Scott Morrison Takes Aim at Anonymous Social Media Accounts, Again

Scott Morrison Takes Aim at Anonymous Social Media Accounts, Again

Australia’s Prime Minister isn’t well-known for his technological prowess. He’s been involved in many a debate with ‘big tech’ over making them pay and asking them to implement absurd changes to their platform. But on Thursday, Scott Morrison said he wants people to stop “being cowards” online and has, whether deliberately or not, reignited the conversation around cracking down on anonymous social media accounts.

Strap in, you’re in for a ride.

“Cowards who go anonymously onto social media, and vilify people, and harass them, and bully them, and engage in defamatory statements – they need to be responsible for what they’re saying,” he said during a press conference.

“We’re responsible for the things that we say and that we do, but yet social media has become a coward’s palace where people can just go on there, not say who they are, destroy people’s lives, and say the most foul and offensive things to people. And do so with impunity.”

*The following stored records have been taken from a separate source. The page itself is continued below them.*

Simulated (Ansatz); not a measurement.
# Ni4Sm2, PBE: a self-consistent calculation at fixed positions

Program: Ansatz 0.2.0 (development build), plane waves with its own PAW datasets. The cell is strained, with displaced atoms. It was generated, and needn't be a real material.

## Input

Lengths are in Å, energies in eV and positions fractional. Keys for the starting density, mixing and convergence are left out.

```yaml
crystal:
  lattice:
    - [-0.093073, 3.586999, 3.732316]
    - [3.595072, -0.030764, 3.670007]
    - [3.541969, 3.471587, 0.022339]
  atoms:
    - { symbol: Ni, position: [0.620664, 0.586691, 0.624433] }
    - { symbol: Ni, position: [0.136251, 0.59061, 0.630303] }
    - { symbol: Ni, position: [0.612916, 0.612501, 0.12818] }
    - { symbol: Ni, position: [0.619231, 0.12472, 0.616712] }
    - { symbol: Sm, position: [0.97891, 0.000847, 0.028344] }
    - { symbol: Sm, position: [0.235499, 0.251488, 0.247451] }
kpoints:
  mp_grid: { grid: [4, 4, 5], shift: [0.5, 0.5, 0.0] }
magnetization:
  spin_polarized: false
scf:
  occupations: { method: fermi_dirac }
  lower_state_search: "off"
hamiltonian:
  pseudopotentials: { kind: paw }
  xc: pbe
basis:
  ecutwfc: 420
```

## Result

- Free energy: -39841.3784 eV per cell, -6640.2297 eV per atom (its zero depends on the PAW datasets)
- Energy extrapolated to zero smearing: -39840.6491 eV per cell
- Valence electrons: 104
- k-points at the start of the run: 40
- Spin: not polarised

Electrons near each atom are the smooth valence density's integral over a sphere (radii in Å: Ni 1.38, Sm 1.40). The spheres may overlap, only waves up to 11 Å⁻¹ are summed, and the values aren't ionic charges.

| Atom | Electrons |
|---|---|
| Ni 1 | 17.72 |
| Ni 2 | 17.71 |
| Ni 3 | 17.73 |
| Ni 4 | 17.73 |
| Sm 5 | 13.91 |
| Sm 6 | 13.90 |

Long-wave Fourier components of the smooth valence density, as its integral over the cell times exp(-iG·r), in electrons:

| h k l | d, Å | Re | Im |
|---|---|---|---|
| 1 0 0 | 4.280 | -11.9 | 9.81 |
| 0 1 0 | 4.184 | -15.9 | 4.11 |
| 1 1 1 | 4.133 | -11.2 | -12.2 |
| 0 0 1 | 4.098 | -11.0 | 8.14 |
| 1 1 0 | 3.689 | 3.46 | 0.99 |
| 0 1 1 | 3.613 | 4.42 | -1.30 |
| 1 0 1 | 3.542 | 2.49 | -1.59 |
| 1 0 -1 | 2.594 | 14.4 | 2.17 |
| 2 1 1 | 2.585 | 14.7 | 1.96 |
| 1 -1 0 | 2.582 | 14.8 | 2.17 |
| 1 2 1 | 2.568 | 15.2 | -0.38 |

According to Morrison, people should have to identify who they are. (He’s essentially backing the call from his deputy Barnaby Joyce and our Attorney-General Michaelia Cash). But he’s placing the responsibility on the likes of Facebook.

“The companies, if they’re not going to say who they are, well they’re not a platform anymore, they’re a publisher and you know what the implications of that means,” he said.

The implications of that, my friends, is that a publisher is liable for what is said on their platform and therefore defamation law comes into play.

So What Does Morrison Want?

If you cast your mind back over the last 18 months or-so, Australia has had some pretty epic laws pass Parliament. We’ve had the Online Safety Act, which gives the eSafety Commissioner (among many, many other things) the ability to request social media sites takedown inappropriate content. There’s also the Media Bargaining Code that was aimed at getting tech giants to make up for Australian newspapers losing their traditional revenue model.

Earlier this year, the PM told me that although global tech giants are changing the world, his government cannot let them run it.

Now, Morrison is threatening more.

“People should be responsible for what they say … and the technology that enables it – and the lack of accountability that sits around it – is just not on,” he said.

“You can expect us to be leaning even further into this.”

He praised the laws I mentioned above, and reiterated Australia is “world-leading” on these issues. He said his government intends to set the pace. That pace, while not yet defined, could be in form of forcing those that use anonymous social media accounts to use their real name.

What About Account Verification?

I’ve been following this discussion for a while. About a year ago, Australian eSafety Commissioner Julie Inman-Grant rejected the practicality of a ‘know your customer’-type regime for social media companies to verify the identities of their users.

Yes, such a regime would put an end to anonymous social media accounts, but logistically it’s a mammoth task.

“It would be very challenging, I would think, for Facebook for example to re-identify — or identify — its 2.7 billion users,” she said. “How do they practically go back and do that and part of this has to do with how the internet is architected.”

While she admitted it was not impossible, she said it would create a range of other issues and that removing the ability for anonymity or to use a pseudonym is unlikely to deter cyberbullying and the like.

And forcing people to use their real names? There would be huge civil libertarian pushback, especially in the U.S..

He’s not making you change your name from Seymour Butz to your birth name just yet (there’s a whole other discussion to be had around the implications of forcing people to use a dead name, too), but he does want to hold big tech accountable for the actions of its users.

And there’s logic in asking people to stop being bullies or to stop spreading misinformation. But do I need to remind you of how long it took to address what was happening in your own house, Mr Prime Minister?